No circularity: numerical QNM computation on fixed background is independent

full rationale

The paper solves the perturbation equations for scalar, electromagnetic, and Dirac fields on the given regular black-hole metric using Padé-improved WKB (with Prony validation only for the scalar mode). The regularity parameter enters solely through the background metric functions; the computed frequencies and damping rates are outputs of the numerical scheme, not inputs or fitted quantities. No self-citation chain, ansatz smuggling, or redefinition of the regularity scale in terms of the quasinormal spectrum occurs. The derivation chain therefore remains self-contained against external benchmarks.

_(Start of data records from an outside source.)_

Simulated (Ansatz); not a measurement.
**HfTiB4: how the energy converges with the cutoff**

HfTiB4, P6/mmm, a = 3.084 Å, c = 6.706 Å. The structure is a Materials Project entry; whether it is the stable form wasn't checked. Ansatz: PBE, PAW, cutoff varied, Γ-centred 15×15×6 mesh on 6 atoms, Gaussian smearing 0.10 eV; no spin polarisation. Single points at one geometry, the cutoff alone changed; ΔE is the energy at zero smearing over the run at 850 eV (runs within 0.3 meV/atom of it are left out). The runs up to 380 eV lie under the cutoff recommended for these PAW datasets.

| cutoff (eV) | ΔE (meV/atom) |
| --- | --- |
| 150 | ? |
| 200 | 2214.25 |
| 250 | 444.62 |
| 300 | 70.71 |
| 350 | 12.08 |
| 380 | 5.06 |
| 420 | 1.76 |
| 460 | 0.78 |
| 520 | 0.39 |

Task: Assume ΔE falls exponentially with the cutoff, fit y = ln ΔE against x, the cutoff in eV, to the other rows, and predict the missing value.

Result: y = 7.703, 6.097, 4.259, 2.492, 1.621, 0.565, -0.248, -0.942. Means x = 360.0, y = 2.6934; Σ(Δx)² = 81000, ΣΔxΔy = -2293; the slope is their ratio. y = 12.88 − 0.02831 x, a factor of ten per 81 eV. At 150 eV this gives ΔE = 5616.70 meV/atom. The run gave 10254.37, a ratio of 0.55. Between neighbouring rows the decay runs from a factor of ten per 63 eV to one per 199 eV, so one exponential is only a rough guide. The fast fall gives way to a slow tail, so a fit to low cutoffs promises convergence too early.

Axiom & Free-Parameter Ledger

1 free parameters · 2 axioms · 0 invented entities

The paper relies on the existence of an exact asymptotically flat regular black-hole solution sourced by a phantom Dirac-Born-Infeld scalar field. The perturbation equations are the standard massless wave equations on that fixed background. No new free parameters are introduced beyond the regularity scale already present in the background metric. No invented entities beyond the phantom scalar are postulated in the abstract.

free parameters (1)
  • DBI regularity scale
    The parameter controlling the size of the regular core in the background metric; its value is varied to produce the reported spectral shifts.
axioms (2)
  • domain assumption The background metric is an exact solution of the Einstein equations coupled to the phantom DBI scalar.
    Invoked when the perturbation equations are written on this fixed geometry.
  • standard math Massless scalar, electromagnetic, and Dirac fields propagate on the fixed background without back-reaction.
    Standard linear perturbation assumption in black-hole ringdown calculations.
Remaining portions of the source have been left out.